Lower Frederick Township, the municipality governing the village, had limited success in reducing inflow and infiltration (I&I). Without substantial improvement, the 4,800 residents faced constructing a larger treatment plant, a solution they couldn't afford.

While attending a state wastewater conference, Manning found the Multiplexx PVCP cured-in-place manhole lining system from Terre Hill Composites. Between 2006 and 2011, the township spent $228,000 to install 40 liners, patch 14 leaks, and replace risers, frames and covers on 40 more manholes.

The efforts reduced average flows by 30,000 gpd and three-month peak average flows by 50,000 gpd. Based on an estimated treatment cost of 0.6 cents per gallon, the reductions represent an annual savings of $70,000.

Initial efforts

The township has 25 miles of 8- to 12-inch PVC sanitary sewers, installed in 1978, and 350 48-inch brick cone and precast manholes 3 to 15 feet deep. The sewage plant, which was upgraded in 2003, treats an average of 150,000 gpd using Purestream AER-O-FLO extended aeration tanks and a Schreiber clarifier.

The upgrade also required a new lift station at the plant. During a high water episode, Manning opened the wet well and noticed huge maple leaves floating on the surface. "That got us looking at five manholes along the creek where we found the grout missing between the covers and structures," he says.

In December 2006, a contractor rehabilitated the manholes with PAMTIGHT watertight ductile iron covers and polyethylene seating rings. Workers also grouted frames to risers. "For five years, the area didn't flood and we never knew if the covers worked," says Manning. "In 2011, two back-to-back tropical storms proved that they did."

In most manholes, however, infiltration was the problem. High groundwater pressure caused 5/8-inch-diameter streams of water to jet across some structures, bringing in 10,000 gpd. "From 2000 to 2005, a contractor grouted all the manholes and repaired bad saddle connections on the PVC pipes," says Manning. "We learned that grouting just moved the leaks somewhere else."

Long-term solution

Manning took the manhole lining system literature from the conference to Carol Schuehler, P.E., the township engineer with Urwiler and Walter. "A big selling point for us was the 10-year non-prorated warranty on the liners against failure, including leaks and corrosion," she says. "Standard contracted leak repairs have a one-year maintenance bond."

In 2007, the township issued one contract for standard repairs and another for 10 liners installed by Terre Hill Composites. "The following year, the grouted manholes were leaking again, so we switched completely to the PVCP-F liners," says Manning.
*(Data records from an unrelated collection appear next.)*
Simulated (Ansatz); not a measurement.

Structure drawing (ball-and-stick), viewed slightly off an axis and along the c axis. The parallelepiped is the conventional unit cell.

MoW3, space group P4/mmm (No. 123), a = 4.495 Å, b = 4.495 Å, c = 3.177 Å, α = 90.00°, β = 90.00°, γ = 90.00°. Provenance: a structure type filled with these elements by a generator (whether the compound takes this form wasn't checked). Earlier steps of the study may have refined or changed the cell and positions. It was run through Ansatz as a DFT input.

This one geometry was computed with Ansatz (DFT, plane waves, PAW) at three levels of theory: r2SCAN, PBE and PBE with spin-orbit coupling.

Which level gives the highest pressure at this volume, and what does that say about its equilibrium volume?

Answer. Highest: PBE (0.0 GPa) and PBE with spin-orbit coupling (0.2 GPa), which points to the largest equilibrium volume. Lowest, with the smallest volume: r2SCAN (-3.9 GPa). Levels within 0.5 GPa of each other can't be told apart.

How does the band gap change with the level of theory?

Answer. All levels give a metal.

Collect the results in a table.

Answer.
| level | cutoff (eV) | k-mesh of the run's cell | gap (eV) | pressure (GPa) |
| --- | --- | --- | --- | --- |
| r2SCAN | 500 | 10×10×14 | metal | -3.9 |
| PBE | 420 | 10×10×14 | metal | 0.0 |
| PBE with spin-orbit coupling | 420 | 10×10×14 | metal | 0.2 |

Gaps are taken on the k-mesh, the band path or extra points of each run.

According to Terre Hill president William Oberti, PVCP-F stands for PolyVinyl Chloride with Polyester fleece and Fused seams (the plastic is welded into a monolithic structure). The composite liners have 25 mils of PVC on the exposed side fused with fleece on the back side, and layers of woven roving fiberglass mat between the PVCP and structure substrate. The liners for Lower Frederick averaged 139 mils thick.

Workers from Terre Hill Composites measured the manholes from the top casting to the flow-channel invert before fabricating the custom liners. They arrived on-site in the installation truck housing a 1,000-gallon water tank, air compressor, 5,000 psi/4 gpm pressure washer, 17 kW generator, 15 hp electric blower, and a 400,000 Btu, 2.7 gpm oil-fired water heater producing 320-degree water.

Under pressure

Workers cleaned the manholes, cut away protrusions and steps, patched as needed, and plugged above bench inlets. They sealed infiltration points using non-shrink cementitious grouts, hydraulic cements, and, for heavy leaks, pump Aqua Seal, a dual-component hydrophobic polyurethane chemical grout.

"The walls don't have to be dry before we line," says Oberti. "Under pressure, the 100-percent solids, VOC-free hydrophobic epoxies we use will force residual moisture out of the way."

After laying plastic on the ground, the crew impregnated a liner with the epoxy blend, attached it to an installation manifold, and used a crane on the back of the truck to lift and lower it into the manhole. Although the liner could hold air and pressure on its own, workers inserted an inflation bladder as a fail-safe measure through the manifold, which resembles an inverted tuna can. Ratchet straps sealed the liner around the can, which has ports for air and heat, an outlet pipe, and gauges in the lid.

"Inflating and pressurizing the liner forces the epoxy into the substrate, creating mechanical anchors in the substrate so the liner becomes one with the host as the epoxy cures," says Oberti. Introducing vaporous water into the bladder at 200 degrees F and holding the pressure at 3 psi cured the epoxies in about 60 minutes. A valve controlled pressure and heat by limiting the vapor escaping through the outlet pipe.

Professional touches

Once the liner cured, workers removed the lid and lowered a submersible pump to remove 300 to 400 gallons of condensate. They reinstated the inlets and outlets with a 6-inch blade on a reciprocating saw. "Laying the blade flat gives us a tapered cut," says Oberti. "Although it's a sealed interface, we still dress the edges with a silica mastic we manufacture. It's heavy in glass to ensure the edges are as robust against hydrogen sulfide as the PVC interior."

Installations took four to five hours, and Terre Hill inserted two liners per day. Afterward, Manning no-ticed infiltration drop by 40,000 gpd.

The township originally requested the non-invert lining system in which the channel remained open and flow continued under the liner. Workers plugged the main inlet line and bypassed the flow as needed. "We found leaks in the channels when we inspected them the following spring," says Manning. "From then on, we went with invert lining."

According to Oberti, the invert lining system has enough material for workers to shape the liner around the channel and down to the invert, then up and across the bench to the walls. Manning found no more leaks.

The results the township has seen since the installations have justified the expense. In 2010, plant flows exceeded the permit level on 12 days; a 62.5 percent reduction from 32 days in 2006. In 2011, rainfall was more than 50 percent higher than normal and included Hurricane Irene and Tropical Storm Lee, yet only 14 days were over the limit.

"Standard leak repairs cost $925 per manhole and must be repeated every two or three years," says Schuehler. "Liners cost $3,470 each, but last 10 years or more. Besides the annual savings in treatment costs, they saved us $8 million by delaying the necessity for a new treatment plant."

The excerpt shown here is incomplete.